= otf-classifier
Web service to align free text to the learning progressions text as document classification
NOTE: This is experimental and proof-of-concept code
NOTE: Project has moved to go modules, remember to export GO111MODULE=on for go get and go build if you are working without module support as default.
This code is based on https://github.com/nsip/curriculum-align[]. It puts in place a document classifier
(https://en.wikipedia.org/wiki/Tf–idf[]) to classify arbitrary text as aligning to the learning progressions
the code is provisioned with, and outputting the alignments as a web service.
The code is set up to align to indicators; however training corpora are built up against both indicator codes and development level codes, and the latter can be used instead. You can switch by setting the variable `granularity` in classifier.go to be `"Devlevel"` instead of `"Indicator"`.
Binary distributions of the code are available in the `build/` directory.
The web service is made available as a library (`Align()`); the `cmd` directory contains a sample shell for it, which is used in the binary distribution. In the sample shell, the web service runs on port 1576. The test script `test.sh` issues representative REST queries against the web service.
The web service takes the following arguments:
[source,console]
----
GET http://localhost:1576/align?area=W&text=....
----
where _area_ is the learning area (`Numeracy` or `Literacy`), and _text_ is the text to be aligned. Both the _text_ and the _area_ parameters are obligatory.
For example:
[source,console]
----
http://localhost:1576/align?area=Numeracy&text=information
----
For larger payloads or automated environments calling the classifier, an equivalent POST method is also avialable which will accept a JSON payload:
[source,console]
-----
curl http://localhost:1576/align -H 'Content-Type: application/json' -d'{"area":"literacy","text":"confident sentences"}'
-----
The response is a JSON list of structs, one for each curriculum standard that the service is configured for, with the following fields:
* Item: the identifier of the curriculum item (indicator) whose alignment is reported
* DevLevel: the identifier of the development level corresponding to the curriculum item (indicator)
* Path: the path down to the indicator or development level
* Text: the text of the curriculum item whose alignment is reported
* Score: the score of the alignment. This is the score generated by github.com/jbrukh/bayesian: it is a negative number, and the higher the number (i.e. the closer to zero), the better the alignment of the text to the curriculum standard.

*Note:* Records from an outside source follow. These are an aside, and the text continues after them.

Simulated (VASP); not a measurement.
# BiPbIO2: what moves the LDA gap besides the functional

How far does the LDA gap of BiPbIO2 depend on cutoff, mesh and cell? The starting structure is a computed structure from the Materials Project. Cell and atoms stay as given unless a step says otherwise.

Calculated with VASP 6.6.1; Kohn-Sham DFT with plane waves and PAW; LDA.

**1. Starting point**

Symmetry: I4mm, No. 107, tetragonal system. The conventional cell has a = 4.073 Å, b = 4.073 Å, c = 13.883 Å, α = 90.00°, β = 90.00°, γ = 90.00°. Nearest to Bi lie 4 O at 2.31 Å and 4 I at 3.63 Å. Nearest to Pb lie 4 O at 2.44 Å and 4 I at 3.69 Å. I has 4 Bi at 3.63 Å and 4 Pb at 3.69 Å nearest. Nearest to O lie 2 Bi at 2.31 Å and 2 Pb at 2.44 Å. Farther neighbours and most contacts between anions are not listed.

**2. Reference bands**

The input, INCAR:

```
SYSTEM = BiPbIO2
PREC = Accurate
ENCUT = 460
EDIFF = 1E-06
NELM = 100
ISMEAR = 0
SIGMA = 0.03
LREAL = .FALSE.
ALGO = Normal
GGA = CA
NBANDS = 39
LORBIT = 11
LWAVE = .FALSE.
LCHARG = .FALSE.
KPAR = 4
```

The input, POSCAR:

* Matches: the top five words that were the basis for the alignment of the curriculum item to the text
** Text: the matching word
** Score: the logarithmic score
For example:
[source,console]
----
[
{
"Item": "uri/version/00b902b5-7065-430f-b6de-f9b92aac85ff",
"Text": "identifies symmetry in the environment",
"DevLevel": "UGP3",
"Path": [
{
"Key": "General Capability",
"Val": "Numeracy"
},
{
"Key": "Element",
"Val": "Measurement and geometry"
},
{
"Key": "Sub-element",
"Val": "Understanding geometric properties"
},
{
"Key": "Progression Level",
"Val": "UGP3"
},
{
"Key": "Heading",
"Val": "Transformations"
},
{
"Key": "Indicator",
"Val": "identifies and creates patterns involving one- and two-step transformations of shapes (e.g. uses pattern blocks to create a pattern and describes how the pattern was created)"
}
],
"Score": -58.50905189596907,
"Matches": [
{
"Word": "collects",
"Score": -25.328436022934504
},
{
"Word": "information",
"Score": -25.328436022934504
}
]
}
]
----
The documents passed to the document classifier are also indexed, and can be queried through
the web service `index`:
[source,console]
----
GET http://localhost:1576/index?search=word
----
The `Path` lookup of an indicator or progression level code or URI can be queried through the web service
`lookup`:
[source,console]
----
GET http://localhost:1576/lookup?search=UGP3
----
To use embedded in other labstack.echo webservers, replicate the `cmd/main.go` main() code:
[source,console]
----
align.Init()
e := echo.New()
e.GET("/align", align.Align)
e.GET("/lookup", func(c echo.Context) error {
query := c.QueryParam("search")
ret, err := align.Lookup(query)
if err != nil {
return err
} else {
return c.String(http.StatusOK, string(ret))
}
})
e.GET("/index", func(c echo.Context) error {
query := c.QueryParam("search")
ret, err := align.Search(query)
if err != nil {
return err
} else {
return c.String(http.StatusOK, string(ret))
}
})
----
The web service is configured to read any JSON files in the `curricula` folder of the executable; the file included in the distribution is a mockup of the proposed machine encoding of the National Learning Progressions.
== 1576
https://en.wikipedia.org/wiki/Curriculum[]:
> The word "curriculum" began as a Latin word which means "a race" or "the course of a race" (which in turn derives from the verb _currere_ meaning "to run/to proceed"). The first known use in an educational context is in the https://books.google.com.au/books?id=bG5EAAAAcAAJ&printsec=frontcover&hl=el&source=gbs_ge_summary_r&cad=0#v=onepage&q=curriculum&f=false[_Professio Regia_], a work by University of Paris professor https://en.wikipedia.org/wiki/Petrus_Ramus[Petrus Ramus] published https://en.wikipedia.org/wiki/St._Bartholomew%27s_Day_massacre[posthumously] in 1576.